Kafka - building real-time stream data pipelines

2017/05/01

Big Data / architecture

Big Data / architecture / Kafka / streaming

Over the past few years, Kafka has become the most exciting new addition in the big data distributed architecture. Originally developed at LinkedIn, its founders Jay Kreps, Jun Rao and Neha Narkhede have launched a company Confluent to develop its open-core business model. The software at its core, Apache Kafka reinvents the database log to provide a highly scalable and fault tolerant, high performance distributed system, which serves as the data pipeline backbone for stream data processing.

The motivation of its founders to build Kafka came from the lack of a modern architecture to handle the continuous flow with data. Traditional databases were for storage and ETL couldn’t manage data in real-time. With businesses undergoing digital transformations, more and more of the core business data is generated in real-time, which requires processing and analysis in real-time as well.

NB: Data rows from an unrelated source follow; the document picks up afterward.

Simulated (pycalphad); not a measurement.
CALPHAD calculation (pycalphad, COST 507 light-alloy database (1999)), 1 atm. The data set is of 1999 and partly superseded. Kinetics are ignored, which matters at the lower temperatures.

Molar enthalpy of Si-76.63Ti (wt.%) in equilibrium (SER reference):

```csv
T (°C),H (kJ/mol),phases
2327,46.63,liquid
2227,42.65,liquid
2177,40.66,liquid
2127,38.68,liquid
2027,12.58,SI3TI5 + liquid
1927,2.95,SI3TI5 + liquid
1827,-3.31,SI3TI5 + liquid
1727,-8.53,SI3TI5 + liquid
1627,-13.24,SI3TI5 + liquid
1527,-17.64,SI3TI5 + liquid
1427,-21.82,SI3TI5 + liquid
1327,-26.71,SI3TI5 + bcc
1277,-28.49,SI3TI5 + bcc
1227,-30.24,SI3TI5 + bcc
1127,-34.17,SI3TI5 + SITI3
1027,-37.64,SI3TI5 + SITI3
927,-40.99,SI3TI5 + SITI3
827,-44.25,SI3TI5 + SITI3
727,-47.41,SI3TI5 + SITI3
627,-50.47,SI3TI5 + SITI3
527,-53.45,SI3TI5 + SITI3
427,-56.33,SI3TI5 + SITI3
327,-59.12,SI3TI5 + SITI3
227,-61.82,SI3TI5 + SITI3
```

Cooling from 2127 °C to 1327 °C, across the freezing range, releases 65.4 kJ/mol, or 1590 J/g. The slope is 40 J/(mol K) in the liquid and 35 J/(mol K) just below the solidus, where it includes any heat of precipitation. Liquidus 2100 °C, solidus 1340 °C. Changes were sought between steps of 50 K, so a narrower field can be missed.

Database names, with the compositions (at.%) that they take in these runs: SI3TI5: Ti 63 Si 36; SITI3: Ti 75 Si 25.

Kafka may look similar to traditional message queue systems, but unlike older MQ systems, it has built-in partitioning, fault-tolerance, better throughput and is massively scalable. Let’s look at how Kafka is built.

Core architecture:

message - the unit of data in Kafka (similar to a row in an RDBMS). It’s basically an array of bytes, and can also have optional metadata in a key. A batch is a collection of messages. For efficiency, messages are written into Kafka in typically compressed batches.
schema - this provides a structure so that the message content can be understood. Avro is most commonly used due to its compact serialization format, strong data typing and support for schema evolution, but other formats like JSON and XML can also be used.

Kafka topics

topics and partitions - In Kafka, messages are categorized into topics, which are in turn broken down into a number of partitions. A partition can be thought of as analogous to a database commit log, and a topic similar to a database table. Messages are written to a topic in append-only mode and read in order beginning to end. Each partition can be hosted on a different server, which allows Kafka to be horizontally scalable.
producers and consumers - these are Kafka clients or users of the publish/subscribe system. Messages are created by producers and read by consumers. The messages in the partitions are each assigned a unique identifier (sequential number) called the offset. The consumer keeps track of the offset to keep track of which messages it has already consumed.
brokers and clusters- are Kafka servers which receive messages from producers, assign offsets and store messages to disk as well as service consumers. Brokers are designed to operate as individual nodes as part of a cluster. One broker in the cluster, the cluster controller manages the administrative operations e.g. assigning partitions to brokers and monitoring for broker failures.
Zookeeper - Kafka uses Apache Zookeeper to store the metadata for the brokers or the cluster, as well as consumer client details. Consumers have the configurable choice to use either Zookeeper or Kafka for committing offsets, though the latter is preferred to remove dependency on Zookeeper.

Confluent drives the development of open-core additions to the Kafka ecosystem. The major additions are:

Cross cluster replication with MirrorMaker - this is a tool for mirroring data between two data centers. It uses a collection of consumers to consume selected topics (which are to be replicated) from the source cluster and send the messages to a target cluster using a producer.
Kafka Connect / with connectors (version 0.9 onwards) - a framework to move data between Kafka and other external systems e.g. databases, search indexes, file systems etc. As the Kafka connect architecture involves its own cluster, worker processes, connectors, source and sink tasks, I’ll review it in a later post.

Data pipelines

Kafka is now used as the some of the biggest data pipelines in the world (e.g. at LinkedIn, Uber or Netflix). Due to its architecture, it effectively decouples producers and consumers within the pipeline. Due to its durable retention of data in distributed partitions, Kafka also provides built-in fault-tolerance and scalability. As it is a streaming data platform, it can be used to support anything from near-real-time pipelines to hourly batches.

Fig. Kafka data pipeline at Uber

The continuous, low latency data processing allows Kafka to complement Hadoop and other big data processing systems. The continuous generation of core business data today is more suitable to continuous stream data processing. Common stream processing use cases are :

Fraud and anomaly detection in real-time
Real-time user targeting for advertising
Customer profiling e.g. in insurance
Operational monitoring of server and network infrastructure

The open-source community has continually added new features to Kafka. Confluent provides its open-source distribution with additional components including Kafka connect, Kafka streams and schema registry. However, improvements are still required in multi-tenancy and monitoring (admin UI like the Confluent control center) aspects.